Opinion
2019-1350 N CR
12-24-2020
The People of the State of New York, Respondent, v. Isaac Brown, Appellant.
Isaac Brown, appellant pro se. Meyer, Souzzi, English & Klein, P.C. (A. Thomas Levine of counsel), for respondent.
PRESENT: :
Isaac Brown, appellant pro se.
Meyer, Souzzi, English & Klein, P.C. (A. Thomas Levine of counsel), for respondent.
Appeal from a judgment of the Justice Court of the Village of Rockville Centre, Nassau County (William J. Croutier, Jr., J.), rendered July 25, 2019. The judgment, after a nonjury trial, convicted defendant of using a mobile telephone while operating a motor vehicle, and imposed sentence.
ORDERED that the judgment of conviction is affirmed.
Defendant was charged in a simplified traffic information with using a mobile telephone while operating a motor vehicle (Vehicle and Traffic Law § 1225-c [2] [a]). Following a nonjury trial, the Justice Court found defendant guilty of the charge.

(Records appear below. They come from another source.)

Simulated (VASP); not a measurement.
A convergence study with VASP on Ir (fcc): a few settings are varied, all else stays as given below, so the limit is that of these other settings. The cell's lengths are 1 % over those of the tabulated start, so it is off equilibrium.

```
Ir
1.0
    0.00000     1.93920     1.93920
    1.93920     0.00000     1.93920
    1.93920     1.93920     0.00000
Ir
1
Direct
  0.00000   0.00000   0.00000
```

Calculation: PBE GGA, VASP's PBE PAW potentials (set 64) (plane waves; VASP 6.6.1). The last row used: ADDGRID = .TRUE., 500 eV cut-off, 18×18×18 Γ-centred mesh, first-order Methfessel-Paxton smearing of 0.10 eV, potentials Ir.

To the extent that defendant's contention on appeal is viewed as a legal insufficiency claim, it is not preserved for appellate review since defendant failed to move to dismiss the charge following the close of all of the evidence at trial (see CPL 470.05 [2]; People v Gray, 86 NY2d 10, 19-20 [1995]), and we decline to review it as a matter of discretion in the interest of justice (see People v Devaul, 60 Misc 3d 130[A], 2018 NY Slip Op 50993[U] [App Term, 2d Dept, 9th & 10th Jud Dists 2018]). However, upon a defendant's request, this court must conduct a weight of the evidence review and, thus, "a defendant will be given one appellate review of adverse factual findings" (People v Danielson, 9 NY3d 342, 348 [2007]). In fulfilling our responsibility to conduct an independent review of the weight of the evidence (see CPL 470.15 [5]), we nevertheless accord great deference to the factfinder's opportunity to view the witnesses, hear their testimony and observe their demeanor (see People v Mateo, 2 NY3d 383, 410 [2004]; People v Bleakley, 69 NY2d 490, 495 [1987]). If it appears that the trier of fact has given the evidence the weight it should be accorded, the verdict should not be disturbed (see CPL 470.15 [5]; Danielson, 9 NY3d 342). Upon a review of the record, we are satisfied that the verdict of guilt was not against the weight of the evidence (see People v Romero, 7 NY3d 633 [2006]; People v Asvazadourain, 59 Misc 3d 137[A], 2018 NY Slip Op 50567[U] [App Term, 2d Dept, 9th & 10th Jud Dists 2018]; People v Tzotzchev, 43 Misc 3d 138[A], 2014 NY Slip Op 50709[U] [App Term, 2d Dept, 9th & 10th Jud Dists 2014]).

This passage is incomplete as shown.